This collection of 36 images from NASA’s Hubble Space Telescope features galaxies that are all hosts to both Cepheid variables and supernovae. These two celestial phenomena are both crucial tools used by astronomers to determine astronomical distance, and have been used to refine our measurement of the Hubble constant, the expansion rate of the universe. SCIENCE: NASA, ESA, Adam G. Riess (STScI, JHU)

That doesn’t mean the work is done though. By the 2000s, the estimate for the Hubble constant was fairly accurate, at 72 kilometers per second per megaparsec, but this had an error of plus or minus 8. Since then, this figure has been refined more and more, with a recent finding of 74.03 in 2019.

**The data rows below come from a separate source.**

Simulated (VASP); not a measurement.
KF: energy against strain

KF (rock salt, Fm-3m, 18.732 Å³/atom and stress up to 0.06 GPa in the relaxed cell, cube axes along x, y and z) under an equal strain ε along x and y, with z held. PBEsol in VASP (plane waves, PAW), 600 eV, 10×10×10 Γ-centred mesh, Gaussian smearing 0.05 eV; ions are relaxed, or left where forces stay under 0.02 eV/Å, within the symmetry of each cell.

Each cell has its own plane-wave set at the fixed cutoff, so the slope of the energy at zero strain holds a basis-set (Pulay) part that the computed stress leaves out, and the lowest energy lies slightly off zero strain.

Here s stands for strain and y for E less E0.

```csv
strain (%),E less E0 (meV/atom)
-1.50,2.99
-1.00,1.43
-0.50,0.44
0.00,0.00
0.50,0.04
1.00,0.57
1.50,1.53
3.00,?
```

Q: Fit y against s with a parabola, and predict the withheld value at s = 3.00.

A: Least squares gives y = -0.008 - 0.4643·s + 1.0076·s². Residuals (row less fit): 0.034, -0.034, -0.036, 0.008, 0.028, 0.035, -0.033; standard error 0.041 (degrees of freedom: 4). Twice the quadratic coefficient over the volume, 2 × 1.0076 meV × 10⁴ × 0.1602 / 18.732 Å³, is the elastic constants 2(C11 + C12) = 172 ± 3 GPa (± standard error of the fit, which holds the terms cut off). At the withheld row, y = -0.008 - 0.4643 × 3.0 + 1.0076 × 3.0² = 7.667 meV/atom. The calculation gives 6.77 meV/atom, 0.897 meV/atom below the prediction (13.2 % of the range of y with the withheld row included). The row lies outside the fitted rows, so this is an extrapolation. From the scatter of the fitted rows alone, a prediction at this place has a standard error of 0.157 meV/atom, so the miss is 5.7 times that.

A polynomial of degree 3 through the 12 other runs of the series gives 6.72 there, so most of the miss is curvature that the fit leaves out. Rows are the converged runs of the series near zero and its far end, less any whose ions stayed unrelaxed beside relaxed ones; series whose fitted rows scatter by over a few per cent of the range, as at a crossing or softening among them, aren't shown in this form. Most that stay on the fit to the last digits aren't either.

However, there’s a kink in this explanation. The expansion rate as measured by Hubble and other telescopes does not agree with the rate predicted by data from the earliest stages of the universe. So researchers used Hubble data in a project called SHOES which used both variable stars called Cepheids and Type Ia supernovae as mile markers to measure distances, in order to get the most precise measurement yet of the Hubble constant.

“This is what the Hubble Space Telescope was built to do, using the best techniques we know to do it. This is likely Hubble’s magnum opus, because it would take another 30 years of Hubble’s life to even double this sample size,” said Adam Riess, lead author of the study, in a statement. “You are getting the most precise measure of the expansion rate for the universe from the gold standard of telescopes and cosmic mile markers.”

Riess’s team looked at 42 supernova explosions, which act as distance markers, and were able to hone in on a figure of 73.04 for the Hubble constant, with an uncertainty of just 1.04. That is eight times more precise than Hubble was expected to be able to produce when it was launched.

However, even at this accuracy, there is still a discrepancy between this number and that predicted by data from the earliest universe, which is measured by looking at the cosmic microwave background. These results predict that the Hubble constant should be around 67.

So the mystery remains, and astronomers don’t have an explanation for why these numbers differ. The discrepancy could point to a whole new type of physics we have yet to learn about.

For now, though, the number for the Hubble constant as measured by looking at today’s universe is as accurate as it is likely to get.

“The Hubble constant is a very special number,” said cosmologist Licia Verde in the statement. “It can be used to thread a needle from the past to the present for an end-to-end test of our understanding of the universe. This took a phenomenal amount of detailed work.”

The research will be published in The Astrophysical Journal.